The Andaman Islands, located in a basin known for its complex tectonic history, is frontier territory for explorationists – and a recent target for a seismic reprocessing effort. Graphic courtesy of Google Maps
When you reprocess a line of seismic data, the second time around can provide a passel of new info.
This was the case when Spectrum ASA reprocessed a 10,600-kilometer line of 2-D multi-client data in the geologically complex area offshore the Andaman Islands off India’s east coast.
“The seismic data are from five different surveys ranging from 1982 to 2001 vintage,” said Gary Scaife, geological adviser at Spectrum. “The seismic dataset extends over the fore-arc basin, volcanic arc and back-arc basin areas of the Andaman Sea Basin east of the emergent islands.
“The earlier processing was good for the time,” Scaife said. “We reprocessed using both industry-wide algorithms and our own in-house algorithms; the project included both pre-stack time and depth migration, or PSTM and PSDM, respectively.
“The main objective of the reprocessing effort was to provide a good quality regional survey,” he said, “and to improve the interpretability of the complex structures found within the dataset by improving the imaging of the entire seismic section, both shallow and deep.”
Spectrum was awarded the project via the Directorate General of Hydrocarbons in India.
The Andaman Sea Basin has evolved through a complex tectonic history beginning in the Cretaceous associated with the oblique convergence between the Indian and west Burmese tectonic plates.

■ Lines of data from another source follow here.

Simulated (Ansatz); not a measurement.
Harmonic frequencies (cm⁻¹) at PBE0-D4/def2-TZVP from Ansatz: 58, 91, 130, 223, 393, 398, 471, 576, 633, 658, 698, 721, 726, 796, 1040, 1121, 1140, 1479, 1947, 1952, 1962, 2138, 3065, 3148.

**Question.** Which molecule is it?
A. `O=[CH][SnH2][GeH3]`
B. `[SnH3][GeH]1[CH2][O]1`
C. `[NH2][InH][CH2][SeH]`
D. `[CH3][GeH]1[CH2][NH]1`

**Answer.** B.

Scaife noted the main tectonic elements that can be observed going west to east:
- Andaman Trench/Inner Slope.
- Outer High/Trench slope break.
- Fore-Arc Basin.
- Volcanic Arc.
- Back-Arc Basin.
- Mergui Terrace.
“The Indian sector of the Andaman Sea Basin is regarded as frontier territory, with only 13 wells drilled in the project area east of the Andaman Islands,” Scaife said. “The first of these wells hit gas in Miocene limestone.”
This discovery was determined to prove the existence of active hydrocarbon systems that contain generating hydrocarbon source, reservoir and seal features along with migration and trapping mechanisms.
“Even so,” Scaife noted, “the majority of the basin, particularly deepwater, has yet to be explored.”
The Andaman Sea Basin lies between and on trend with the mature hydrocarbon-producing provinces of Myanmar to the north and Indonesia to the south.
Both these areas contain world class producing fields.
An example of limestone build-up – the basin’s cap rock. The section length is 28 kilometers.
Scaife emphasized that features observed on the Spectrum reprocessed seismic appear to be analogous to these fields and indicate these successful play fairways can be extrapolated into the Andaman Sea Basin frontier area.
Late Cretaceous and Eocene age sediments are reported to be the primary source rocks in the basin. They possibly are the source of the gas in the Miocene in the aforementioned discovery well.
“Biogenic gas is reported to be sourced from Neogene sediments as evidenced from the present day active mud volcanoes,” Scaife said. “Miocene carbonates and turbidites of the Mio-Pliocene are reported to be the reservoir rocks with intra-formational shales and tight limestone of Neogene age acting as cap rocks within the basin.”
Interpretation of the reprocessed data has shown that the Andaman Sea Basin harbors all of the necessary components for successful hydrocarbon exploration.
The interpretation identified potential source, reservoir (carbonates and clastics) and seal intervals and also structural and stratigraphic trapping geometries.
Scaife noted that direct hydrocarbon indicators (DHI) are observed, which include:
- Gas clouds.
- Bright and flat spots.
- Seabed pock marks.
- Vent mounds.
He added that bottom-simulating reflectors indicate the presence of gas hydrates.
Granted, the reprocessing program yielded significant results over the earlier processing.
But getting from there to here was no slam-dunk.
Scaif summarized the considerable challenges to the reprocessing effort:
- Data spread over a large area incorporating very varied geological terrains.
- Differences in ages and parameters of acquisition and the very sparse grid.
- Big bathymetric range from very shallow water to 3.5-plus kilometer water depth.
- Often dealing with high relief and abrupt changes in water depth.
- Structural/tectonic complexity, e.g., numerous steep dips with the angle and direction of dip varying dramatically within short distances.
- Complicated ray paths and considerable amount of data from out of the plane of the section complicating the velocity analyses and contaminating the multiples.
- Shallow reefs, rugose small-scale structures and very variable velocities scatter energy and complicate deeper imaging.
When all was said and done, the imaging was improved via:
- Reducing multiple contamination.
- Enhancing the signal-to-noise ratio by attenuating energy scattered by shallow geology.
- Improving the continuity of events.
- Enhancing the temporal and spatial resolution and, therefore the seismic character.
- Improved imaging of the deeper section.